Make More Mistakes

Nearly 50 years before fictional Jerry’s Maguire’s mission statement, The Things We Think and Do Not Say, the real-life Bill Bernbach, then creative director at Grey Advertising in New York, typed out a letter to his bosses at the agency. If you read Bernbach’s letter and make appropriate substitutions (including replacing “men” with “people” – it was 1947, after all), it could easily have been written about our business today.

Bernbach wrote, “I don’t want people who do the right things. I want people who do inspiring things.” He acknowledged that, “Superior technical skill will make a good ad better. But the danger is a preoccupation with technical skill or the mistaking of technical skill for creative ability. … The danger lies in the natural tendency to go after tried-and-true talent that will not make us stand out in competition but rather make us look like all the others.”

At NuVoodoo, we’re huge believers in superior technical skill and using research to better understand audiences – it’s why we’re focused on delivering actionable intelligence to our research clients. Henry Ford never uttered the statement frequently attributed to him, “If I had asked people what they wanted, they would have said faster horses,” but the statement remains a fine way to explain the limitations of research.

Consumers have neither the time, nor the inclination to imagine possible innovations in any business other than the ones that they work in themselves. When we ask them, listeners tell us they want stations with more music and fewer commercials. They tell us that they don’t like talk on music radio stations. But, there are hundreds and hundreds of music radio station morning shows with ratings to prove consumers wrong.

If we follow literally the directives of listeners, radio would end up sounding like our new Internet competitors: music only, no talk, no soul, sterile. Yet we can all name stations that over-perform because they connect with something deeper in their listeners. It may be their local community. It may be the community that surrounds the music the station plays. It may be something else entirely. But, it’s these stations that connect in deeper ways that will continue to thrive despite the ultimate music variety and lower commercial loads of Internet radio.

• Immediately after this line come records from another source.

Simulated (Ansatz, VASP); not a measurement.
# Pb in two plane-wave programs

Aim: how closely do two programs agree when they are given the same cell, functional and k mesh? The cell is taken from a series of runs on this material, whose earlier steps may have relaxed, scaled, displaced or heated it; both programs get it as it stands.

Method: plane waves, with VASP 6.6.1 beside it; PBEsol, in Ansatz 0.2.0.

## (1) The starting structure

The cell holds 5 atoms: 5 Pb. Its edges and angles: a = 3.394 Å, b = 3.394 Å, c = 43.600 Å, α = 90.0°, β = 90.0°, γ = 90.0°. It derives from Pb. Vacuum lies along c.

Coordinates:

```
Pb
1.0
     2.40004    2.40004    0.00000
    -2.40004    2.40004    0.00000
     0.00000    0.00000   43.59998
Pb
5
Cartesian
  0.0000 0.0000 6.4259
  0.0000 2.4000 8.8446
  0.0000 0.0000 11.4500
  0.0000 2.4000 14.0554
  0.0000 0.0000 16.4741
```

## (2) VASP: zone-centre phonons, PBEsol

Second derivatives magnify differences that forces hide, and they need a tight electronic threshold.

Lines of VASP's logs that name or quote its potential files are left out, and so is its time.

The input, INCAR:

It’s up to the people in the radio business to find new ways to delight and inspire listeners, to make radio that stands out from other stations, to do new things on the air. Yes, at NuVoodoo we have research methods that can better inform new on-air initiatives. We have tracking methods to get feedback to help identify successes-in-the-making (or identify failures more quickly).

Everyone in radio can name formats or personalities who were innovative in their time. Every one of those innovations came with risk, could have failed, but they moved the business forward. And, yes, everyone in radio can name formats or personalities that failed, some spectacularly. Famed UCLA basketball coach, John Wooden, said, “If you’re not making mistakes, then you’re not doing anything. I’m positive that a doer makes mistakes.” What risks are you prepared to take in the name of making better radio?